Improve performance of Splay Tree in crdt.Text data structure to prevent skewness

raararaara commented 1 month ago

What would you like to be added:

Currently, Splay trees are used in the crdt.Text data structure. While Splay trees are efficient when performing operations sequentially in a contiguous range, they suffer from the drawback that sequentially inserted elements are linearly arranged on the tree, leading to it becoming a skew tree. In a tree with N vertices, performing M operations guarantees performance in O((N+M) log N) time. However, if the tree becomes skewed, each operation may take O(N) time initially before returning to faster performance. This issue may lead to performance degradation in the crdt.Text data structure due to the skewness of the Splay tree. It is essential to explore methods to prevent skewness that could affect the performance and efficiency of the Text data structure.

Why is this needed: To maintain and enhance the performance and efficiency of the crdt.Text data structure in the face of potential skewness issues in the Splay trees.

raararaara commented 1 month ago

Regarding the above, I would like to share what @justiceHui previously thought and experimented with.

How to prevent the structure of the splay tree from becoming a skew tree

To maintain the structure of the splay tree and prevent it from becoming a skew tree, it would be a good idea to use a method of randomly selecting about 10 vertices and splaying them every time an element is accessed about 100 times. Implementing this function is not difficult if you utilize existing implementations. Specifically, you can randomly generate an integer smaller than the size of the subtree you want to balance and splay it. When you want to preserve the previous root, use splay(x, p) := x, similar to collecting sections into one subtree. You can use it by defining an operation that raises it as a child of p. According to Dynamic optimality conjecture, since the splay tree is also a kind of binary search tree, it is assumed that the total number of operations (time complexity) required when manipulating the tree multiple times is not greater than that of all other binary search trees.

He shared the results of testing a scenario in which five operations {insert_after, insert_before, order_of_node, erase, erase_range} are randomly performed and a scenario in which only insert_after is performed using code written in C++.

The source code is from here, and the data used in the experiment is from here.

As a result of randomly selecting and splaying one vertex every 500 operations, the number of rotations (sum.rot) performed in 260,000 operations have increased by 7%, and the maximum number of rotations performed in individual operations (mx.rot) have decreased by 66%.

m4ushold commented 1 month ago

I tried the above code with a random seed, but the performance worsened on average.

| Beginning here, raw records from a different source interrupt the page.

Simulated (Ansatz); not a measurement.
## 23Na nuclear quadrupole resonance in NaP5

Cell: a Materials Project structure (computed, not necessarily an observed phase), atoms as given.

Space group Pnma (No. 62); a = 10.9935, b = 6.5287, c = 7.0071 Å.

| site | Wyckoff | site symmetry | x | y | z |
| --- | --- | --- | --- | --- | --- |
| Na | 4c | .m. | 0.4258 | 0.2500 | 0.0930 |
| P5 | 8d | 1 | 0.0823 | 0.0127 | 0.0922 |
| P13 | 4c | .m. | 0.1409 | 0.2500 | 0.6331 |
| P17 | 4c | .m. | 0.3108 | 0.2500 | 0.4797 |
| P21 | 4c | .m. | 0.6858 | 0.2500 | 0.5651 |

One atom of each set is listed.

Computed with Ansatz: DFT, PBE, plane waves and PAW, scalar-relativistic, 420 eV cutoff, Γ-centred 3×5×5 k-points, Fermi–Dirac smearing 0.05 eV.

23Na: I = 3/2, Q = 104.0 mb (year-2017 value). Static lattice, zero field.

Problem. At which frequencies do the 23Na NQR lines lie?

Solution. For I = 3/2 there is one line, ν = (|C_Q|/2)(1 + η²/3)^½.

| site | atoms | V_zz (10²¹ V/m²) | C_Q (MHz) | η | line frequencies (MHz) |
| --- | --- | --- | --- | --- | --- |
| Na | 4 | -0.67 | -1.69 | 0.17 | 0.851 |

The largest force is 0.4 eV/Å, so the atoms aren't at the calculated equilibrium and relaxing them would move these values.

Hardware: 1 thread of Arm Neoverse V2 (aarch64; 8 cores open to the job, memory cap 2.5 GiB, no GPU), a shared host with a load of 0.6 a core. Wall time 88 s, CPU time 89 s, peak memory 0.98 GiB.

I experimented with incorporating the idea from this paper into @justiceHui's approach by adding a probabilistic splay of the parent vertex. In my opinion, the paper's deterministic method was not very effective. I used Scheme 2 from the paper because it yielded the best results and was easy to implement.

I compared @justiceHui's method, the paper's method, and a hybrid of the two. When I tried the above code with the random seed, the performance worsened on average. So, I ran the experiments multiple times with different seeds and averaged the outcomes.

The source code is available here, and the data used in the experiment is the same as mentioned above.

The results showed that randomly selecting and splaying one vertex every 600 operations, combined with splaying the parent vertex with a 1/2 probability, led to a 6% increase in the total number of rotations (sum.rot) over 260,000 operations. However, the maximum number of rotations performed in individual operations (mx.rot) decreased by 60%.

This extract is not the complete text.